Thursday, November 6, 2008

UU's are Thankful for . . .


If I have one goal in my life, it is to engage in the act of gratitude each and every day, if not each and every moment. In the midst of everything that can go wrong or may not be perfect, there is ALWAYS something to feel blessed about out and to be thankful for.

Last Sunday at Fellowship, my kids and I began exploring the themes of Thanksgiving. We have yet to consider the historical implications of the holiday; we've only discussed the practice of recognizing what you are thankful for in your life.

What this has done for me is to remind me to be mindful of what I am thankful for in my own life. While on a bike ride with a friend on Sunday, I gained insight into a really special one:

I am thankful for the people in my life who encourage me to try new things, to push myself further, and to seize every available moment to experience life.
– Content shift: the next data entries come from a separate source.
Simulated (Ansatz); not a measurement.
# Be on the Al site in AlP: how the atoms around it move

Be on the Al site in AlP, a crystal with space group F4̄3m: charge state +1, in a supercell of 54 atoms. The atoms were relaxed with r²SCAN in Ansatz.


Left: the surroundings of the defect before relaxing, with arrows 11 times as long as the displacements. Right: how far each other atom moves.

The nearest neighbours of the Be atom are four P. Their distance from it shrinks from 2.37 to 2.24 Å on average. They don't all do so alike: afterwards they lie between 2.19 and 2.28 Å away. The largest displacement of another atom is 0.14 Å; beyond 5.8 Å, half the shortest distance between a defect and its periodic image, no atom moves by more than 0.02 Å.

What are you thankful for today?

4 comments:

plaidshoes said...

We started three (one for each kid)trees at our house. I hope by Thanksgiving the trees are full of things they are thankful for. I also opened it up to helpful things they have done for others. I think it is a great visual idea. I hope to do each year.

Bill Baar said...

We asked my son once and he told us he was thankful for the decomposers.

He had learned about worms and things in a science class (this must have been second or third grade) and the cycle of life and how decomposers started the cycle off again...

He was thankful for them.

Shannon said...

decomposers! I love it.

Bill Baar said...

thanks Shannon...

a post on Thankfulness I wrote a few years ago.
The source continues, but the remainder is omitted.